Five critical factors in business transformation

The credit crunch and global recession are forcing some organizations to transform themselves, but speakers at a recent Toronto conference for human resources leaders warn that business transformations will fail if organizations focus solely on cost cutting and job reduction. “While cost cutting is a necessary defensive move in these difficult economic conditions, we also need to focus on offence to build a positive vision of the future and involve employees in the transformation,” says Bruce Simpson, director, McKinsey & Company at the recent conference, sponsored by Verity International, an HR consulting firm.

Simpson, whose firm authored the global study, “Organizational Transformation and Engagement: Highlights from an Executive Study,” says that the personal style and involvement of chief executive officers, the authenticity and honesty of the senior management team, and a focus on business fundamentals and culture are all critical to successful business transformations.

“Our research indicates that only one-third of business transformations succeed,” Simpson adds. “Transformations with leaders who were strongly involved and led from the front were twice as successful as those with uninvolved leaders.”

So, how does an organization engage its workforce in its transformation efforts?

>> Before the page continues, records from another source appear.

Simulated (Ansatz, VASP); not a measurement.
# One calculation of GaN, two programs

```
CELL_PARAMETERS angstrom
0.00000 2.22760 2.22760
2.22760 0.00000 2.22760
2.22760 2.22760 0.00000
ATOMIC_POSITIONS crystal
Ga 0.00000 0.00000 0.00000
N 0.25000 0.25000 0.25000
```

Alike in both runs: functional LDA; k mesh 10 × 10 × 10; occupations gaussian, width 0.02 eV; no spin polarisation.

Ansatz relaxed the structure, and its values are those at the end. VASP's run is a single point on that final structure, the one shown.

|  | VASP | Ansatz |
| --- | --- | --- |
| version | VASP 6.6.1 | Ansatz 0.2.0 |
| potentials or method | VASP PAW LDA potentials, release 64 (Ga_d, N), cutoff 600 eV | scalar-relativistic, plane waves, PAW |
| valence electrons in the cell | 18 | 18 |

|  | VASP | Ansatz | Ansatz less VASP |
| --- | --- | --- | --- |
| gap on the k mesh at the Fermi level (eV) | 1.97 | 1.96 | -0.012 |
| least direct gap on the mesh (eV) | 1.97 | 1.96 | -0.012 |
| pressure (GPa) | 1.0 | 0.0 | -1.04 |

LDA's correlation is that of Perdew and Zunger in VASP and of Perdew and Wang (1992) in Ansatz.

“Communication, communication, and more communication,” says Elizabeth Stevenson, managing director, career management and transition practice, Verity International. She suggests:

-    Active communication from leaders outlining the positive reasons for change and what the future vision looks like;
-    Continual communication regarding the process – tell them what is going to happen next and when, tell them when it is complete, and what is going to happen next; and
-    Communicated using every medium possible – email, employee portals, town halls, department meetings, individually, in groups, and through employee action planning teams.
A good communication plan allows leaders to mobilize employees around a clear vision of the future, and create the momentum needed to successfully transform a business.

But when jobs are lost, what then?

“It is critical to reduce the fear and uncertainty caused by change and job losses. Treating people who lose their jobs with dignity, respect, and support can have a profoundly positive impact on the employees remaining. It helps them move on and engage in the transformation, knowing that their former colleagues were well looked after, and they will be too, should it happen to them,” Stevenson says.

According to McKinsey’s research there are five critical success factors in business transformation. Simpson summarized them for the conference audience:

  1. Set clear aspirations for the future of the organization, anchored in external and internal realities.
  2. Ensure the top management team is aligned, focused and driving the change.
  3. Co-create a change story that describes a positive mission and purpose and engage the organization broadly in its description and execution.
  4. Integrate the change in culture with a focus on financial performance rather than doing two separate programs.
  5. Engage in skill-building and relentless follow-through and execution.